The Democrats running for president who quickly called for Supreme Court Associate Justice Brett Kavanaugh’s impeachment over the weekend aren’t backing down – despite The New York Times issuing a major revision to its blockbuster story that ignited the demands in the first place.
For the most part, those candidates are not even acknowledging the story update.
Meanwhile, Rep. Jerry Nadler, the Democratic leader of the House Judiciary Committee, seemed to brush off his party's calls to begin proceedings against Kavanaugh, saying on a radio show Monday: "We have our hands full with impeaching the president right now.”
Many of the major 2020 Democratic candidates for president over the weekend released statements calling for Congress to impeach Kavanaugh, citing the Times' reporting of an uncorroborated and disputed college-era allegation of sexual misconduct as a reason to impeach.
But late Sunday, the paper revised its portrayed blockbuster story to include the fact that several friends of the alleged victim said she told them she did not recall the reported sexual assault in question.

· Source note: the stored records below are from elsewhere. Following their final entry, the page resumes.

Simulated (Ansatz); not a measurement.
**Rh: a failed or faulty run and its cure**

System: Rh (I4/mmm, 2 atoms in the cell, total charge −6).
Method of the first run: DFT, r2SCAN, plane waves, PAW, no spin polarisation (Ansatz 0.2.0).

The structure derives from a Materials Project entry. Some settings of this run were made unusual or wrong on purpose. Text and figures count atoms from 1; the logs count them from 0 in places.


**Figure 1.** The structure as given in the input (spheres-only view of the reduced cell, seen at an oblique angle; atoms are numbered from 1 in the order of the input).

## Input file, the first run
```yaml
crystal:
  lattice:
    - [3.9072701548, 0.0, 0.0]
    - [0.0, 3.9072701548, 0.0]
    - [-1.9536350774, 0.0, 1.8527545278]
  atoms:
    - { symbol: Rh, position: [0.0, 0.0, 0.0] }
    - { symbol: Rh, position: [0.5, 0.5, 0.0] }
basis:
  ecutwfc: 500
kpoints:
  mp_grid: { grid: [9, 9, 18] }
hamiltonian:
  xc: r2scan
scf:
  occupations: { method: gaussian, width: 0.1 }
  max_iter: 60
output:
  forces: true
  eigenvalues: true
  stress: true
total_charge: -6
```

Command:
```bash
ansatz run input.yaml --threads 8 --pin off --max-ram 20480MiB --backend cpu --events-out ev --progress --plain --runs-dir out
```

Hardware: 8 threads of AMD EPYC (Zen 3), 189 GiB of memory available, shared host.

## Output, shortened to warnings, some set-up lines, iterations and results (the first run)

But that didn’t prompt Democrats to revise or walk back their calls: In one case, billionaire environmentalist Tom Steyer called for impeachment proceedings even after the Times’ update.
“If the only way to get the truth is to launch an impeachment process for Justice Kavanaugh, I support starting that process immediately,” Steyer said Monday.
Fox News has reached out to the Democrats who called for impeachment over the weekend to ask if the candidates have changed their position in light of the newspaper’s editors' note. None have responded yet.
California Sen. Kamala Harris – who said over the weekend that Kavanaugh “must be impeached – did not back down in a new tweet Monday, saying, “The reality of Kavanaugh's confirmation process is that it lacked any integrity — there has never been a meaningful investigation into these allegations. We need the truth.”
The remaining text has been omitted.